Open RDmitchell opened 1 year ago
I will do some testing, but if the labels are not being applied from the Data Quality checks on import, we need to fix that.
It is true that labels are not being added from the Data Quality review on import.
See this doc for details. https://docs.google.com/document/d/1i2qE9bYfb_VDUS3Ul6AyAt9CA6ur0e2DQoVTfysfOGY/edit?usp=sharing
@axelstudios -- this seems fairly important -- can we add it as a relatively high priority to the Q3 list?
@RDmitchell just wanted to check where this is at!
Currently we have to run data quality checks manually for all of our clients and all of their cycles since we don't know when they are adding data and to which cycles. We have to do this at regular intervals to ensure that labels are being updated. It isn't really sustainable for us to do that.
@nllong / @isalanglois -- can we add this to a release patch, maybe for 2.18.0 (?), in the relatively near future.

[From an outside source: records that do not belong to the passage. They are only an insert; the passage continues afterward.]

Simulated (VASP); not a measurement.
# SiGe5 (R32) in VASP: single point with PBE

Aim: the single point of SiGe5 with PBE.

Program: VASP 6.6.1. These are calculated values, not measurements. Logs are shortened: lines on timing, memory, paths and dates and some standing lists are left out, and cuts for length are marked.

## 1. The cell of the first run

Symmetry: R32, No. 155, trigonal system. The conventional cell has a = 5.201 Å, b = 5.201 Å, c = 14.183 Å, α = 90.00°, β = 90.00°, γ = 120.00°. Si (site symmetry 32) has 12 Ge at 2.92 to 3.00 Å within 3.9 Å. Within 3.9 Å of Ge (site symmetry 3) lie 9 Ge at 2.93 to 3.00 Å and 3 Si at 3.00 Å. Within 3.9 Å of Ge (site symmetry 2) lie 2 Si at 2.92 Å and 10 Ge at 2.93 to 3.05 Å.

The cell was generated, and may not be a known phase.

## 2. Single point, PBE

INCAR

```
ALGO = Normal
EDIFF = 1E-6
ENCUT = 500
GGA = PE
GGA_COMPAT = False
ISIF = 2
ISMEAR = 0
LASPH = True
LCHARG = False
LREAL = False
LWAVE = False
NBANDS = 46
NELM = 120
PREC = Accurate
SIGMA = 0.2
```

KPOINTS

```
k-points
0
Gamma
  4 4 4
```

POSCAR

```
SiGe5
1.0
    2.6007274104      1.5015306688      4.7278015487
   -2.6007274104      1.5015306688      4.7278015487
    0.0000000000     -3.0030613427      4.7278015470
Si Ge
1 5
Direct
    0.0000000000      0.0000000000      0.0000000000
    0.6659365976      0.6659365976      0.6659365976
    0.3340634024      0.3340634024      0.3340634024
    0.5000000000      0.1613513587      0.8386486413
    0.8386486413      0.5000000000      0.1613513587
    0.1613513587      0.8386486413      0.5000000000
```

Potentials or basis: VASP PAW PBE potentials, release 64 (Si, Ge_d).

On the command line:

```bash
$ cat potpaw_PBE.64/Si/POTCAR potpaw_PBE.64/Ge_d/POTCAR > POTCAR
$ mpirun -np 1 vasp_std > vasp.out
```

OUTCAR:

See @dreneden1 comment above that they have to do the data quality checks by hand because this isn't working.
@dreneden1 -- reply from @axelstudios
I spent some time looking into that issue, and even though it seems concerning I think it's working as expected
We have two main endpoints for data quality checks - against the imported records (properties/taxlots), and against raw data in import files before they're loaded into SEED
I think the issue with applying labels during the import is that it's before matching/merging, and the newly-imported records could be merged into existing records that have already been fixed
For instance, you have a rule for Year Built missing, and it applies a label to flag it. If you've imported data and fixed the missing fields, and then import a new file without Year Built that completely merges into existing records then data quality will flag the import issues, but there would be no actual issues after merging. I think that's why you have to manually run the rules after import
@dreneden1 -- so I think that we probably want to leave the current functionality, which does mean you need to run the DQ checks manually in the Inventory screen after importing the data.
Hi @RDmitchell I'm not sure I followed all of @axelstudios's comments:
We have two main endpoints for data quality checks - against the imported records (properties/taxlots), and against raw data in import files before they're loaded into SEED
What's the difference?
I think the issue with applying labels during the import is that it's before matching/merging, and the newly-imported records could be merged into existing records that have already been fixed
For instance, you have a rule for Year Built missing, and it applies a label to flag it. If you've imported data and fixed the missing fields, and then import a new file without Year Built that completely merges into existing records then data quality will flag the import issues, but there would be no actual issues after merging. I think that's why you have to manually run the rules after import
I agree with this: a user could be uploaded a file with just a couple of columns (e.g., Property ID and GFA), so you could get a bunch of false alarms of missing fields that were not intended to be imported in the first place. That being said, it would be great if there was an automatic data quality check run that happened once the data was merge in - in other words, an automated data quality check that was happening on the updated inventory, including all columns. That's what I thought SEED was doing, but it doesn't seem so.
@axelstudios -- can you review @dreneden1 suggestions and see if that can be implemented in SEED? Thx
This issue has been automatically marked as stale because it has not had recent activity within 60 days. It will be closed if no further activity occurs. Thank you for your contributions.
This issue has been automatically marked as stale because it has not had recent activity within 60 days. It will be closed if no further activity occurs. Thank you for your contributions.
This issue has been automatically marked as stale because it has not had recent activity within 60 days. It will be closed if no further activity occurs. Thank you for your contributions.
This issue has been automatically marked as stale because it has not had recent activity within 60 days. It will be closed if no further activity occurs. Thank you for your contributions.
Hi @RDmitchell - just wanted to circle back on this one. Is there a pathway to automatically run the data quality checker after an upload?
@dreneden1 -- I don't believe there is a way to do it automatically, but you can run the DQ rules anytime via the Actions menu in the Inventory List.
This is on our list to address, probably next quarter.
Got it - as long as it is on your list!
From Dan Eden, SEED user
We are using the data quality checks, combined with labels, to help us with QA/QC.
Do the labels get applied automatically as part of each data upload? I know that the data quality checker runs during the data pairing process, but I don't think that labels get applied to the properties... I feel like they used to, but maybe not (since sometimes only a few columns are uploaded and this would trigger many labels for missing fields...).
Either way, it seems like I now have to manually select all properties and run the data quality checker for the labels to be applied. Ideally, the data quality checker automatically and update the labels on the properties. Is that something that we can discuss?